It seems we are never too old to learn new things about ourselves. Not long ago, I learned I make a really bad crit partner. Oh, I think I give good criticism, constructive and respectful. However, it appears I’m not so good at receiving it.
I generally have not worked with crit partners up until recently. Perhaps I should have, I don’t know. I suppose when I entered this industry, I never really dreamed anyone would read my books, and so I kept them to myself. It was only when Liquid Silver Books said “yes” to my first book that I began to realize I could do this. And it was only a few months ago that I took on a crit partnership with a few other Liquid Silver authors. For the most part, it all went really well.
And then I received “the” criticism.
I was part of the way into my current WIP, and was still struggling with a few issues when I sent out some passages to one or two people, just so I could get their overall feelings on the book. One of the crits I received really did a number on my confidence.
Now, let me say this: the author who provided the crit said nothing disrespectful. In fact, she had some fabulous points and expressed them with honesty. However, one of her points was that the heroine was completely unlikable and demonstrated few redeeming qualities.
Whoa. Back to square one.
I continued writing and revising this work, but the crit bore a hole in my head and I couldn’t let it go. I began reading between my own lines. I started to dislike my own characters, and doubted the story I needed to tell. All of a sudden, the whole thing seemed unusable. I was ready to dump it.
I had to remind myself: this is one person’s opinion. I hear people express their opinions everyday, and they don’t always jive with mine. So why would this one sting so much?
Perhaps the other author was correct and I didn’t like admitting it. After careful consideration, I set about making some improvements to the piece, and it is better. Even still, I hear the words of that crit every day in my head and worry about the story. I worry about submitting it. I worry about subsequent reviews. I worry, worry, worry.
I finally took the email with the criticism, read it one last time to learn what I could, and deleted it. I felt a lot better after that. After all, a person can only dwell on a negative thought for so long. Eventually, one has to believe and have faith in one’s talent and work.
I reread the manuscript and found passages that made me smile. I revisited my troublesome heroine, and realized there was a lot to admire in her. And I love my hero. This book will work.

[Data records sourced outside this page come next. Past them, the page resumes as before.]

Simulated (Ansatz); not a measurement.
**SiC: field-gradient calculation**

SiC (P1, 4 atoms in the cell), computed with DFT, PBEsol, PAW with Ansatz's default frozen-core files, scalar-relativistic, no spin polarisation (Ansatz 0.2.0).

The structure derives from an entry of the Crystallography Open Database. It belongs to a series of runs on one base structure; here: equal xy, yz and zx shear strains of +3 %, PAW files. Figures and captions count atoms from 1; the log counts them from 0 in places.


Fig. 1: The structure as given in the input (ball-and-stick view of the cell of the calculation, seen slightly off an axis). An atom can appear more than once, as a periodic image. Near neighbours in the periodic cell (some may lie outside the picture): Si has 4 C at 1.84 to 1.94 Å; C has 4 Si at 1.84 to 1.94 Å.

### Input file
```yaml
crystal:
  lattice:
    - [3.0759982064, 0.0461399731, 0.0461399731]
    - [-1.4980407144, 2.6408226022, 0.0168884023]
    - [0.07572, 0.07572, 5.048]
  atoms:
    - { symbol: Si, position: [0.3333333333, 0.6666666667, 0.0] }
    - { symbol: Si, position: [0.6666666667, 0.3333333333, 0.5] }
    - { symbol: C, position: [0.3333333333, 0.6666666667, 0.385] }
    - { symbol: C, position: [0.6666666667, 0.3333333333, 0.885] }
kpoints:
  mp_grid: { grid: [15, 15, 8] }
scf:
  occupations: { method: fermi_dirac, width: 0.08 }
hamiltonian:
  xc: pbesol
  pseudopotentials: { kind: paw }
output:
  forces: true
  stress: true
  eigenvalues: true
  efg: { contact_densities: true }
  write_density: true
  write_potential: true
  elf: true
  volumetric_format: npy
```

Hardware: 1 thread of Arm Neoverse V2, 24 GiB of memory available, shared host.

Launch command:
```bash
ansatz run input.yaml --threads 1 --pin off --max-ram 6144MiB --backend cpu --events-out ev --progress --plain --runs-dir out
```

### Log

So many times in life, we receive messages that we don’t want to hear or accept. That’s normal. Hearing them is one thing, but letting them go is another. At the end of the day, I remembered how I got to this spot in my life, and realized my stories have an audience. I don’t want to let that audience down. I work to craft the best book I can, and hope it floats. I’ve learned that when someone has a negative comment about my work, I need to absorb and use whatever is useful to me. After that, I say “thank you” and to allow it to drift away into the stratosphere.
Criticism can be wonderful, but we need to wear our thick skin when receiving it. After all, none of us is perfect. We can all improve on our work. I thank the author who gave me that critique. I did learn a lot about my writing from it.
However, in retrospect, I think I learned even more about myself.